Deriving the Ideal Gas Law: A Statistical Story

The ideal gas law is PV=NkT, where P is the pressure, V is the volume, N is the number of particles, k=1.38\times10^{-23}\,\mathrm{m}^2\,\mathrm{kg}\,\mathrm{s}^{-2}\,\mathrm{K}^{-1}, and T is the temperature. It constitutes one of the simplest and most applied “equations of states” in all of physics, and is (or will become) incredibly familiar to any student of not only physics but also related fields such as chemistry and various engineering disciplines.

Recently, I’ve come to appreciate the ideal gas law as a very good illustrative example of what statistical mechanics is capable of. In the eighteenth and nineteenth (during the industrial revolution), the field of thermodynamics arose in pursuit of answers to how much energy can be extracted from systems. At the time, the notion of temperature was hotly debated, with one ostensibly reasonable theory being that the flow of a fluid, called “caloric,” facilitated heat transfer. It should be appreciated just how many important results could be derived by our predecessors without precise knowledge of the microscopic physics involved.
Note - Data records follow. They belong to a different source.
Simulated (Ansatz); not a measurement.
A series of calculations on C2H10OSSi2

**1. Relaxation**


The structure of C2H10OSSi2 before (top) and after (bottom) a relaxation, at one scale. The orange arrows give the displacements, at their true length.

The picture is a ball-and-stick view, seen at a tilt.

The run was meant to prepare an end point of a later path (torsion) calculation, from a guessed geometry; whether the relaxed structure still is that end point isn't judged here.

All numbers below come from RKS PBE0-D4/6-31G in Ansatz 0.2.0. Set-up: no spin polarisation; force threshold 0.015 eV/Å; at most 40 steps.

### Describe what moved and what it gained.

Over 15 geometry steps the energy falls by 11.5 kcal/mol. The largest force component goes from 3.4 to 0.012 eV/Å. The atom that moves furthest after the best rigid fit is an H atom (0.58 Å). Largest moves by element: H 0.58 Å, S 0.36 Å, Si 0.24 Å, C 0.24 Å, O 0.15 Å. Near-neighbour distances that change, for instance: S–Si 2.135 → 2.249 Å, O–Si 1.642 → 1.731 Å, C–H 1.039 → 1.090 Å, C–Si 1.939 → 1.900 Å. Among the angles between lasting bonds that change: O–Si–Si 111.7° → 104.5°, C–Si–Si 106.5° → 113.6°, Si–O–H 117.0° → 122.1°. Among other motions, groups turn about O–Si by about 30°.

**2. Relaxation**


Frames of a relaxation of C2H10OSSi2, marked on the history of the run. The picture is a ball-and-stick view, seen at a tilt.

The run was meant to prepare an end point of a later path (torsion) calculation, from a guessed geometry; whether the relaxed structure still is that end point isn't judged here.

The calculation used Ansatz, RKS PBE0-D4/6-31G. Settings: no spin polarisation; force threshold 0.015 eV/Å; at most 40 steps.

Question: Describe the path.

Statistical mechanics arises from a desire to understand how thermodynamics arises from microscopic physics, either classical or quantum. While classical thermodynamics is able to achieve a great deal, it is philosophically difficult to reconcile the microscopic and macroscopic worlds without some statistical framework that can translate the former to the latter. Moreover, it allows us to determine the thermodynamic behavior of new systems that are hard to reason about a priori—how, for example, should we expect the stars in a star cluster to behave? What about a complicated, novel quantum field theory?

In this article, I will present a number of different derivations of the ideal gas law within the framework of statistical mechanics. In the process, I hope to motivate the different ensembles of statistical mechanics (which ultimately just encode the behavior of possibly large systems for which only a small amount of bulk information is known). In the process, I hope that an overview of these derivations will be a useful introduction for current physics students (or other interested people) to a notoriously (but arguably needlessly) opaque field.